16 December 2008
In a preliminary report, released today on behalf of the World Meteorological Organization (WMO), the global mean temperature for 2008 is 14.3 °C, making it the tenth warmest year on a record that dates back to 1850.
Climate scientists at the Met Office Hadley Centre and the Climatic Research Unit (CRU) at University of East Anglia maintain the global climate record for the WMO. They say this figure is slightly down on earlier years this century partly because of the La Niña that developed in the Pacific Ocean during 2007.
La Niña events typically coincide with cooler global temperatures, and 2008 is slightly cooler than the norm under current climate conditions. Professor Phil Jones at the CRU said: "The most important component of year-to-year variability in global average temperatures is the phase and amplitude of equatorial sea-surface temperatures in the Pacific that lead to La Niña and El Niño events".
The ten warmest years on record have occurred since 1997. Global temperatures for 2000-2008 now stand almost 0.2 °C warmer than the average for the decade 1990–1999.
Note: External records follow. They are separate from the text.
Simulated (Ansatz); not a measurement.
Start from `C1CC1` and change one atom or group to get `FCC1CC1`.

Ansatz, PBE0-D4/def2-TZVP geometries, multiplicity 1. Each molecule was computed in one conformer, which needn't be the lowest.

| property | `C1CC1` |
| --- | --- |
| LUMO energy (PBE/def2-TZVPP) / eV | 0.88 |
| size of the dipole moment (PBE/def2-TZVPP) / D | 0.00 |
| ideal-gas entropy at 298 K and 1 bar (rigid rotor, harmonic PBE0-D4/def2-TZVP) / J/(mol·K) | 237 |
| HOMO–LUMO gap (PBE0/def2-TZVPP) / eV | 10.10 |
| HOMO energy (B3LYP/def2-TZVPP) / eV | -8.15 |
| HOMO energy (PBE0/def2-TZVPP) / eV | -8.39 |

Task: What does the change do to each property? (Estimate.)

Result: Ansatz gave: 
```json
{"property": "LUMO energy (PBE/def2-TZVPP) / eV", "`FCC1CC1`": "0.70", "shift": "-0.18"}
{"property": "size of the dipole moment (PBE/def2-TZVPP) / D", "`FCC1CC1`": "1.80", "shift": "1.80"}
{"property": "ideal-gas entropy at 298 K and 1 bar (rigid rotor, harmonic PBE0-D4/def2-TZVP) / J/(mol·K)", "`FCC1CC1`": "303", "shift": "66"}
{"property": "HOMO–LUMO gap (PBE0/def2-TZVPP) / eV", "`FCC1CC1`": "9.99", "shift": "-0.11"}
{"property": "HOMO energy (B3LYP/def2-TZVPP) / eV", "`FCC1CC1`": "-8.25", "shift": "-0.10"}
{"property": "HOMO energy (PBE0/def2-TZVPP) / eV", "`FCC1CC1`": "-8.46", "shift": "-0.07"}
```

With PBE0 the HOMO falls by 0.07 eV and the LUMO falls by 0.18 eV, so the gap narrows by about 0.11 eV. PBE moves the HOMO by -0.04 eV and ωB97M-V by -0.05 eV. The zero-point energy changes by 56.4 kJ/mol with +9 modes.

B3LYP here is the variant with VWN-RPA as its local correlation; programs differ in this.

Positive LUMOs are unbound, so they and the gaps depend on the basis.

Dr Peter Stott of the Met Office says our actions are making the difference: "Human influence, particularly emission of greenhouse gases, has greatly increased the chance of having such warm years. Comparing observations with the expected response to man-made and natural drivers of climate change it is shown that global temperature is now over 0.7 °C warmer than if humans were not altering the climate."
Calculating the changing risk attributable to human influence is part of an ongoing collaboration between the Met Office Hadley Centre and the University of Oxford. Commenting on the dramatically increased odds of such warm years because of human induced climate change, Dr Myles Allen from Oxford University said: "Globally this year would have been considered warm, even as recently as the 1970s or 1980s, but a scorcher for our Victorian ancestors."
Beneath the underlying warming, temperature continues to fluctuate from year to year as a result of natural variations. Stott added: "As a result of climate change, what would once have been an exceptionally unusual year has now become quite normal. Without human influence on climate change we would be more than 50 times less likely of seeing a year as warm as 2008."